It was Thursday, Nov. 4, 2004. Mainstream top 40 radio was a mix of hip-hop, “extreme” alternative crossovers and, for pop balance, teen punk. WHTZ (Z100) New York, which had just launched an urban sister station, WWPR (Power 105), was trying to make its way back to the mainstream, although sometimes that meant 50 Cent‘s “P.I.M.P.” and Matchbox Twenty‘s “Bright Lights” in close proximity, without anything good in the middle.
A year or so earlier, Kelly Clarkson‘s “Miss Independent” had been one of the few legit uptempo pop hits. By December, Clarkson was back on the radio with “Breakaway,” which, as of that day, was just a soundtrack single. The waltz-tempo song, which took a while to prove itself as a real hit, didn’t do much for the fun factor of the format, but it further established the first American Idol winner as a an act with more than one radio smash.
That afternoon, “Breakway” hadn’t peaked yet. I had just pulled into the grocery store parking lot and there was a surprise on Z100: another new Clarkson single. And that was how I heard “Since U Been Gone” for the first time.

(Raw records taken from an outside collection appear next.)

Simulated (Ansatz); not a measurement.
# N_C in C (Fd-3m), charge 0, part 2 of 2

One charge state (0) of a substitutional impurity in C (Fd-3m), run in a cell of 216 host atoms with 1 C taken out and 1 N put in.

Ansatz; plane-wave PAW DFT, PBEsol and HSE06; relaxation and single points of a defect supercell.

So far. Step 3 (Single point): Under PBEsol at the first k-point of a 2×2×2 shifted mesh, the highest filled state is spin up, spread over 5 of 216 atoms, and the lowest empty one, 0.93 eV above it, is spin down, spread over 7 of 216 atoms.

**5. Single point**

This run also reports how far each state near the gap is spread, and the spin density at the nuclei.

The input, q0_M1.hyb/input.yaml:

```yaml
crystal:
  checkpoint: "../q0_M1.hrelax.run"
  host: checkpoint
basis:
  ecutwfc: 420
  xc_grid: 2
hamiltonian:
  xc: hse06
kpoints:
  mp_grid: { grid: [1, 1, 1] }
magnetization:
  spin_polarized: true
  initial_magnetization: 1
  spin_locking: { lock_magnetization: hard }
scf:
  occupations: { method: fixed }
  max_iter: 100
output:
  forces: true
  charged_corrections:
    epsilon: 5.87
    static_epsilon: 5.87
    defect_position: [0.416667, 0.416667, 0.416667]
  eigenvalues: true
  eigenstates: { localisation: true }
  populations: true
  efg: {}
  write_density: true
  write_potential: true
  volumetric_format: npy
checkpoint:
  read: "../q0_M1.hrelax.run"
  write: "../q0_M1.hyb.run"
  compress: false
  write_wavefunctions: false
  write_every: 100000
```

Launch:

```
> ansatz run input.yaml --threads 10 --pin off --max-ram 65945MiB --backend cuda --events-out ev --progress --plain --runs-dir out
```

It’s not a stretch to call that a turning point for mainstream top 40, and for Z100 itself. Over the course of Breakaway, Clarkson became top 40’s showcase artist. The sway of American Idol in creating a more pop-centric culture was repeatedly cited. With time, the ability of producers Max Martin and Dr. Luke to create pop hits that were as cool as what other formats can offer turned out to be just as important.
As of this writing, it’s been a week since the release of “Heartbeat Song,” the lead-off single from Clarkson’s Piece By Piece. Seven days of airplay has taken the song to No. 39 on the Mainstream Top 40 chart. What that number disguises is where the airplay is coming from. In the first week, Z100 played “Heartbeat Song” only once. KIIS Los Angeles hasn’t played it at all, according to Nielsen BDS Radio. Neither has KHKS (Kiss 106.1) Dallas. Only two Mainstream Top 40 stations in the top 10 markets, WKSC (Kiss 103.5) Chicago and WXKS (Kiss 108) Boston, gave “Heartbeat Song” any significant first week airplay. So did Sirius XM Hits1.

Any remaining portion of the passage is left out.